Re: HTML and XML

Elliotte Harold wrote:

> I'm not aware of any current specs that attempt to prescribe 
> the handling of a byte stream received over HTTP,

Well, I think it's clear that there are normative specifications that 
define the correct >>interpretation<< of a {media-type; octet-stream} pair 
received over HTTP (see [1]).  I agree that HTTP and associated 
specifications do not typically "prescribe the handling" of such streams. 
Indeed, my point in this note is to discuss the distinction between a 
specification for "correct interpretation" and one for "prescribed 
handling".  As it happens, I see that distinction, and the disagreements 
some of us have about it, as fundamental to the difficulties we all have 
coming to easy agreement on how best to deal with error handling in 
specifications like HTML and XML.

By "correct interpretation" of the pair I mean that the specifications 
tell you what you can conclude.  For example, if I serve:

        Content-type: application/xml
        Entity-body:  <a><b><b/></a>

the specifications allow me to conclude that two elements have been 
transmitted, one named 'a', the other 'b', with the latter nested in the 
former.  What RFC 2616, RFC 3023, and the XML Recommendation do not tell 
me, is the "prescribed handling".  For example, do I show the elements on 
on the screen, should I apply CSS to them, store them in a database, or 
even perhaps decide that my application is going to thrown an 
application-level error for a root element of 'a', even though it's 
perfectly legal XML.

Now, if I receive the same entity body with a different media type:

        Content-type: application/octet-stream
        Entity-body:  <a><b><b/></a>

I cannot conclude anything about elements.  The resemblance to HTML or 
even Unicode characters may be coincidental (if unlikely).  All I can 
conclude is that I've received a sequence of bits, with some suggestion 
that they be treated in groups of 8.  Again, nothing in the pertinent 
specifications tells me what the prescribed handling is.  A browser user 
agent retrieving this pair may have some conventions, perhaps to offer to 
save a file, but another user agent might quite reasonably do something 
else or declare an application-level error.

A third case:

        Content-type: application/xml
        Entity-body:  <a></b>

Here we can conclude that the data received is not legal per the 
applicable specifications.  What to do about that, though, is not (I 
think) specified by the XML Recommendation, which is referred to by RFC 
3023, which is referred to indirectly by the HTTP specification (RFC 
2616).  So, >prescribed handling< is again not given;  just the conclusion 
that the data is not legal per the specs.  Since the data is not legal, 
anything a user agent might do to help you recover, such as pointing out 
where the tags don't match, is beyond >this layer< of the specifications. 
It's sort of like the C Language Reference and the specification you would 
write for Lint.  Both are useful specifications, but it's a good thing 
that they are separate.  You can imagine lots of lint-like tools, with 
different behavior, that would help different communities of C users deal 
with various potential problems in their (purported) C code.

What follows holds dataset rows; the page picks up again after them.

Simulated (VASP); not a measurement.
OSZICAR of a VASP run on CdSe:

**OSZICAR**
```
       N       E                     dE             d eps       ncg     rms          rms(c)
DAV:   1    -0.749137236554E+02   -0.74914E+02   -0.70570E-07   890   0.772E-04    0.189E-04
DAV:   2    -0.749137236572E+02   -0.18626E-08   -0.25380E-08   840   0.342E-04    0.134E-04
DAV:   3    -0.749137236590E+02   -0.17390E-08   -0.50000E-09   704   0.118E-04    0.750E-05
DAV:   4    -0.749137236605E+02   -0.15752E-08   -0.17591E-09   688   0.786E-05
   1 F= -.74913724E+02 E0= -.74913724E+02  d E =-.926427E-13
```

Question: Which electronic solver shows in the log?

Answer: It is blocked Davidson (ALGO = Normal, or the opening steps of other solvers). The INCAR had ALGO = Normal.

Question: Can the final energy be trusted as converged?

The same is true for XML, I think.  Your data is either legal XML or it 
isn't; that's not a statement about processing, it's just a fact.  I 
choose to think that what I want to do about illegal XML depends on the 
circumstance.  For mission critical applications of XML as a data format, 
a surely want to decline to process the data I've received, but I might 
want to run some tools that help me isolate the errors.  For less critical 
applications I might want to do what XML5 advocates seem to favor, I.e. 
fix up the input as best I can and proceed.  I don't think that the 
documentation for any one of those failure or recovery strategies should 
be inexplicably bound to the specification for the language syntax and its 
interpretation.  Indeed, I think the XML Recommendation goes just a bit 
too far.  The language spec should say:  "here's what's legal XML, and 
here's what you can extract from legal XML".  Full stop.  Specifications 
for pieces of software that deal with data purported to be XML are also 
important, but should be separate, IMO.  So, XML5 may be useful as a 
specification for data that some applications may want to process, but 
XML5 should then not be seen as a replacement for XML itself.  It should 
be seen as a superset to be used with care in places (if any) where it's 
perceived to be a net win.  Whether the community is on balance well 
served by having such an XML5 specification, I'm unconvinced, but there 
are good arguments on both sides I think.

Anyway, I've gone into some detail and probably run on too long, but I'm 
really only trying to make one point:  the specification of correct 
interpretation is not the same as the specification for prescribed 
handling.  I believe that HTTP and the specifications to which it 
delegates do mostly the former in discussing Content-type and Entity-body. 
 HTML 5 does both.  As I've stated before, I would prefer if those two 
sides of the HTML 5 specification were packaged separately, to the extent 
practical.  Roughly that would be:  one document describing legal HTML 5 
and its correct interpretation (in the sense above); the other would be a 
specification for what we might call a "full function browser", and that 
would be where the fixups for the error cases would be documented.  I do 
acknowledge that the tight integration of scripting into the browsers HTML 
handling greatly complicates this story.  I'm not yet convinced that 
something like XML5 will on balance be beneficial, but perhaps it would 
bring value for certain less critical applications of XML.

Noah

[1] http://www.w3.org/2001/tag/doc/selfDescribingDocuments.html#grounding

--------------------------------------
Noah Mendelsohn 
IBM Corporation
One Rogers Street
Cambridge, MA 02142
1-617-693-4036
--------------------------------------

Received on Thursday, 19 February 2009 04:39:30 UTC